Example BERT devices may be a N4901B produced by Agilent Technologies, Inc. of Palo Alto, Calif., a BERTScope™ produced by SyntheSys Research, Inc. of Menlo Park, Calif., or a MP1776A produced by Anritsu Company of Morgan Hill, Calif.

In FIG. 6, a block diagram of an example of an implementation of a new test system 600 utilizing a DFES 602 is shown. The new test system 600 may include a data source 604, transmission channel (i.e., the “channel”) 606, and a receiver 608. The receiver 608 may include the DFES 602, a random noise generator 610, and processor 612. The channel 606 may be in signal communication with both the data source 604 and DFES 602 via signal paths 614 and 616, respectively. Additionally, the DFES 602 may also be in signal communication with both the random noise generator 610 and processor 612 via signal paths 618 and 620, respectively.

As an example of operation, the data source 604 may send a digital input signal 622 through the channel 606 to the receiver 608. It is appreciated by those skilled in the art that the channel 608 is typically less than ideal and therefore usually degrades the digital input signal 622 based on the transmission characteristics of the channel 606. As a result, the channel output signal 624 is the digital input signal 604 degraded by the transmission characteristics of the channel 606. The receiver 608 receives the channel output signal 624 (also known as the “transmitted signal”) and produces a receiver output signal 626 that includes a digital data stream of received symbols.

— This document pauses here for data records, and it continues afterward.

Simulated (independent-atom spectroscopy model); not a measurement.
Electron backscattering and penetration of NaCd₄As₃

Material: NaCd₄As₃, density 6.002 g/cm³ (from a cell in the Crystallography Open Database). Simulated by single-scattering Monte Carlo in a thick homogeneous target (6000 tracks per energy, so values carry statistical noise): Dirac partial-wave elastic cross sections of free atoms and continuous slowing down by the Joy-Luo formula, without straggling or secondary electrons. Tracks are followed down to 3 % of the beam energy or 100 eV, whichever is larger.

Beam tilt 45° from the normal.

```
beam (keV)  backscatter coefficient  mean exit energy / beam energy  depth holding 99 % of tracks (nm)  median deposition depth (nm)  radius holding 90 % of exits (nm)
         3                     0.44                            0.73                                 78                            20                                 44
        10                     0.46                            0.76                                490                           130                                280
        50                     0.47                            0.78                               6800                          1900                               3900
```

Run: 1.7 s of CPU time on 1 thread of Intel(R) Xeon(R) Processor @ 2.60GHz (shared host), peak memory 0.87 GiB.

The data source 604 is any device capable of producing a digital data signal that is receivable by the receiver 608. As an example, the data source 604 and receiver 608 may be modules within an N4910B BERT produced by Agilent Technologies, Inc. of Palo Alto, Calif., a LECROYM1/ADV-1D Oscilloscope produced by LeCroy, Inc. of Chestnut Ridge, N.Y., ME7760B, ME7780A, MP1632C, MP1764, MP1775A, and MP1776A bit error rate test and measurement devices by Anritsu Company of Morgan Hill, Calif., BERTScope™ produced by SyntheSys Research, Inc. of Menlo Park, Calif., or similar devices. The data source 604 and the receiver 608 may both optionally be part of a signal testing system such as, for example, BERT 628.

The channel 606 may be similar to the channels 200 and 300 described in FIGS. 2 and 3, respectively. The channel 606 may include an input cable (not shown), output cable (not shown) and a device under test (“DUT”) (not shown).

The processor 612 may be any type of processor, microprocessor, microcontroller, controller, digital signal processor (“DSP”), application specific integrated circuit (“ASIC”), or programmable machine, or similar type of device and/or module. The receiver 608 may also include an optional memory (not shown) that may be any type of storage device, module, or medium capable of storing data from the processor 612. The memory may also store software (not shown) capable of controlling the operation of the processor 612.

The random noise generator 610 may be any type of device capable of producing a random noise signal 630 having a zero-mean noise process defined by a vector of random variables “n.” The DFES 602 may be implemented as shown in FIGS. 8 and 10.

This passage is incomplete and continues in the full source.